Showing posts with label 2014 Mets. Show all posts

Saturday, April 23, 2016

Curtis Granderson Has Ended the Game of Musical Chairs in Right Field

Curtis Granderson warms up in right field before a game.  Not many other Mets have been able to say the same since 2014.  (Photo by Ed Leyro/Studious Metsimus)

It's been more than a quarter century since Darryl Strawberry patrolled right field for the last time as a member of the New York Mets.  Since then, the Mets have used 17 different Opening Day right fielders.  Sixteen of them made their Opening Day starts in the 23 seasons between 1991 (when Hubie Brooks replaced Strawberry in right) and 2013 (when Marlon Byrd became the word at the outfield position).  No Met started more than three Opening Day games in right field in those 23 seasons and none started more than two consecutive season openers.

Since Strawberry's departure following the 1990 campaign, a total of 126 men have played at least one game in right field for the Mets.  The long list of players includes Chip Ambres, who played a total of two innings in right field for the Mets in 2007 and drove in the game-winning run in that game - his only RBI as a member of the team - to Bobby Bonilla, who just wanted to be a Bronx tour guide to a certain Daily News reporter and author when he wasn't playing right field 229 times during two stints with the Mets.

Of the 126 players who succeeded Strawberry in right, only 17 of them played at least 100 games at the position.  And in the 23 seasons following the Straw Man's departure, no Met played as many as 300 games in right field, as Jeromy Burnitz's total of 290 games in right led all players from 1991 to 2013.  But after a quarter century, the Mets may finally have found their first everyday right fielder since Darryl packed his bags to go home to Los Angeles.

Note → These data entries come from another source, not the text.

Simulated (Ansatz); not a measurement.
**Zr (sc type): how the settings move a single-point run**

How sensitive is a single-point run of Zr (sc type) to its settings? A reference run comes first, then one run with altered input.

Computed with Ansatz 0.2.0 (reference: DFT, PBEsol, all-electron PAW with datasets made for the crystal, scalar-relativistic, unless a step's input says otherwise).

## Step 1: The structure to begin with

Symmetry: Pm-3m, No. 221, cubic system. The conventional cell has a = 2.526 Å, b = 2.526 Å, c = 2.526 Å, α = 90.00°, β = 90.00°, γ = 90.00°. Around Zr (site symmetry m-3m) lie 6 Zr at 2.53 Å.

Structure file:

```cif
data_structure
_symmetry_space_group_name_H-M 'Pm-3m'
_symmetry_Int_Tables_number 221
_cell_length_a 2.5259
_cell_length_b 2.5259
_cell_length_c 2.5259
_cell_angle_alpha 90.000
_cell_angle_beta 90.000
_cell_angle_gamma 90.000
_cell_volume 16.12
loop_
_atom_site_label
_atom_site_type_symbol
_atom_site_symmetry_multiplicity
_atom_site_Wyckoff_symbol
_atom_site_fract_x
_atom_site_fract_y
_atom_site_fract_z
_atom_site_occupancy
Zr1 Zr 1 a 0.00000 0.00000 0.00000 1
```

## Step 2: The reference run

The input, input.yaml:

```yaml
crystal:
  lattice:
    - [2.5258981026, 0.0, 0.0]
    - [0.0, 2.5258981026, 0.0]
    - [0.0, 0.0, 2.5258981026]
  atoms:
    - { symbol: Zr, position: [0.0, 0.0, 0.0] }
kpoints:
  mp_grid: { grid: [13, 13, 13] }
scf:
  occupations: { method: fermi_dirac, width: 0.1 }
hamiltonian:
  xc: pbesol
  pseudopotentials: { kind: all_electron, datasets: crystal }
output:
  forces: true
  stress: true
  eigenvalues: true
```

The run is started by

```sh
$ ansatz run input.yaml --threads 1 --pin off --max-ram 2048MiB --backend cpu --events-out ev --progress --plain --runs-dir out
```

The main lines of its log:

Curtis Granderson signed a four-year contract with the Mets prior to the 2014 campaign.  It wasn't the first time the team had signed a right fielder to a lengthy contract, as the aforementioned Bonilla signed a five-year deal with the Mets following the 1991 season, only to see him shift over to each corner infield position and eventually run himself out of town with a year and a half left on his contract.

As in Bonilla's case, Granderson had a subpar first season in New York.  Bonilla's final year in Pittsburgh in 1991 saw him produce a .302 batting average, a league-leading 44 doubles and his third 100-RBI campaign in four seasons.  As the Mets' new right fielder in 1992, Bonilla batted just .249 with 70 RBI and fewer extra-base hits (23 doubles, 19 homers) than he had doubles in 1991.  Granderson, who produced back-to-back 40-HR campaigns with the Yankees in his final two healthy seasons with the team in 2011 and 2012, did not drive in many runs for the Mets as a middle-of-the-order hitter in 2014 and was eventually moved to the leadoff spot because of his ability to draw walks.  His first season as a Met was mostly underwhelming, as he batted .227 with 20 homers, 66 RBI and 73 runs scored in 155 games, with 142 of those games seeing Granderson playing right field.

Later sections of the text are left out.